A typical electrical grid consists of large-scale centralised power generation plants which generate power, which is then transmitted at high-voltage by the High Voltage Transmission grid to substations located nearer to the end-users. The electric power is then ‘stepped down’ at these substations via a transformer to a lower voltage to be further distributed to consumers. The transmission of electricity is one-way from the generator to consumer, and none of this electricity is stored. Therefore, all the electricity generated must be consumed.
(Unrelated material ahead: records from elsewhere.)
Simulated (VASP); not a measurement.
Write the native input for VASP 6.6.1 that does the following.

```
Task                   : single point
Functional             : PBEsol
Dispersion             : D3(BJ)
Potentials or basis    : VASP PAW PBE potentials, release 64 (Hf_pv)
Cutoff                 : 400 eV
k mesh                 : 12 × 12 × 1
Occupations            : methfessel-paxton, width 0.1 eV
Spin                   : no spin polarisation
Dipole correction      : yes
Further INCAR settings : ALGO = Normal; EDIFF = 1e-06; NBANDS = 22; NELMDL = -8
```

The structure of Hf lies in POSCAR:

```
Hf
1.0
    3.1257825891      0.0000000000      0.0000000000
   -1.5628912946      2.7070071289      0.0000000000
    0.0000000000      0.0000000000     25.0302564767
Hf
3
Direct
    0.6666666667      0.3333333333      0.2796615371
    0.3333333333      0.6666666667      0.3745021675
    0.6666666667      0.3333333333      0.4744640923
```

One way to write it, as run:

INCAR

Consumers of this electricity have meters inside or outside their house displaying their electricity consumption to allow utilities to bill the consumers for their use. Meter readers would come around once or maybe twice a year to read the meters. Using information on the size of the house and other demographic information, and the readings themselves, utilities would give the occupants estimated monthly electricity bills. If the consumer does not pay their bills or there is a dispute, in some grid systems, the electricity supply to the house would need to be turned off manually.
In the event of a blackout or reduced voltage, consumers would then call the utility to inform them of the problem. Otherwise the utility would have no way of knowing the extent and the location of any problems in the grid system. Following the call, the utility would then send a repair team around to asset the damage and resolve the problem.
The smart grid aims to change the way this electricity is consumed in part to adapt to a changing grid network in which small scale electricity generation takes place through (for example) rooftop solar. Additionally, the smart grid allows grid operators to better monitor the infrastructure through new means of communication and technical monitoring. As a bonus to the consumer, smart meters can offer insights into energy consumption and simplified billing.